I think the other ewes must have been covered later than my recollections.  I looked back at my posts around that time and it looks like the first week of November might be when they were bred and not the very tail end of October.  The grey ewe was settled very quickly, which is surprising given that she remains our most skittish and feral ewe herself.  But I thought the gap between her and the others was just two or three or maybe four days.  If it was a week or so, then we could be waiting until the first few days of April for all the lambs to finish making their appearances.

We’re going to see if we can put together a permanent ram pen rather than a temporary one.  Even though Icelandics are not prone to out of season conception, their season goes through April, and they return to fertility during that time.  So it will be easiest going forward to keep the rams completely separate from the girls, especially since it will mean less work separating ewelambs from breeding ewes.  It’s too bad, it would be easier if they could stay in all summer with the ewes and the new lambs.  But our rams do better without the distraction of the ladies, surprisingly.  No dominance fighting, sharing food occasionally, and generally calmer.

 

Rams just won’t stop until they reach the top of the neighbor’s hillside

I am finally starting to feel rested after racing uphill to chase the silly stupid rams.  They have decided the electronet isn’t serious enough and just jump over it or barrel through, as the whim takes them.  So in less than an hour they tore across three different property lines and quite a bit of bramble in pursuit of whatever it is little rams are after when they go roaming.

I spent a good twenty minutes running around in the weeds and blackberries trying to find them and then I get back to the barn to see if some alfalfa will lure them and there they are right next to the barn looking at me like they’d been there the whole time.

So electronet and smart fencing will have to be for ewes only (they never wander, so it can be temporary or permanent for them), and we’ll have to rely on cattle panels for the rams.  Cattle panels are a little too high for them to jump easily, and they seem to actually respect them in general, so they don’t test them in the first place.

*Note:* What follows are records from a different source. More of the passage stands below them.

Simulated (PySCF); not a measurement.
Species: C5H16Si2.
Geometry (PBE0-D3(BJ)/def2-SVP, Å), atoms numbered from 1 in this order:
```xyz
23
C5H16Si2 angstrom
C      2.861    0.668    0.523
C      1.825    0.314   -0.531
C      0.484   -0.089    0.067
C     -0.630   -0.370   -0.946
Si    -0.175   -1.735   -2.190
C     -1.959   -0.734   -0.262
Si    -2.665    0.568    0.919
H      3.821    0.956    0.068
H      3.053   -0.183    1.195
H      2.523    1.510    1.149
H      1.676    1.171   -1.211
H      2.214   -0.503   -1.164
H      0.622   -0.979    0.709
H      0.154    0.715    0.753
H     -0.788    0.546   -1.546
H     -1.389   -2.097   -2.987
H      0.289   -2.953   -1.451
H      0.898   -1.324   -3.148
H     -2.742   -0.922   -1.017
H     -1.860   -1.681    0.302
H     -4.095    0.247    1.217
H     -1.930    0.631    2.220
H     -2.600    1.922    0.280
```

I thought I’d be saving my uphill runs for the third trimester, not the start of the second one.

Pale ewe problems

Our four ewes are all heavily pregnant, but the three dark-colored ones look a bit on the pale side with their muzzles.  As it turns out, the last few days one of the rams has been leaping onto the mineral feeder (sometimes knocking it down) and peeing on the salts within.  So the girls haven’t been getting minerals to the extent they should.

We started offering minerals with the alfalfa pellets they get and the three dark ewes ate some.  Paleness is a potential sign of copper deficiency, as is coarsening of the wool and shedding.  But the latter are also signs of advanced pregnancy for some ewes and not by themselves a bad sign.

I’m not really sure what else to do except keep offering minerals 1-2 times per day with their pellets.  The light colored ewe is fine, but then her copper needs are lower, same with the rams, their fleeces continue to look great and their faces aren’t lightening at all.

The lightening of the three dark ewes is very recent, just the last week, and we started providing minerals over the weekend.

I have no idea how to solve the peeing ram problem, I guess we’ll have to put the minerals really high up this weekend.  Which we thought we had, but we were clearly wrong.

I’m not quite as nauseous of late, so I can spend more time with the sheep than just tossing some hay in and running away before I get sick in the barn.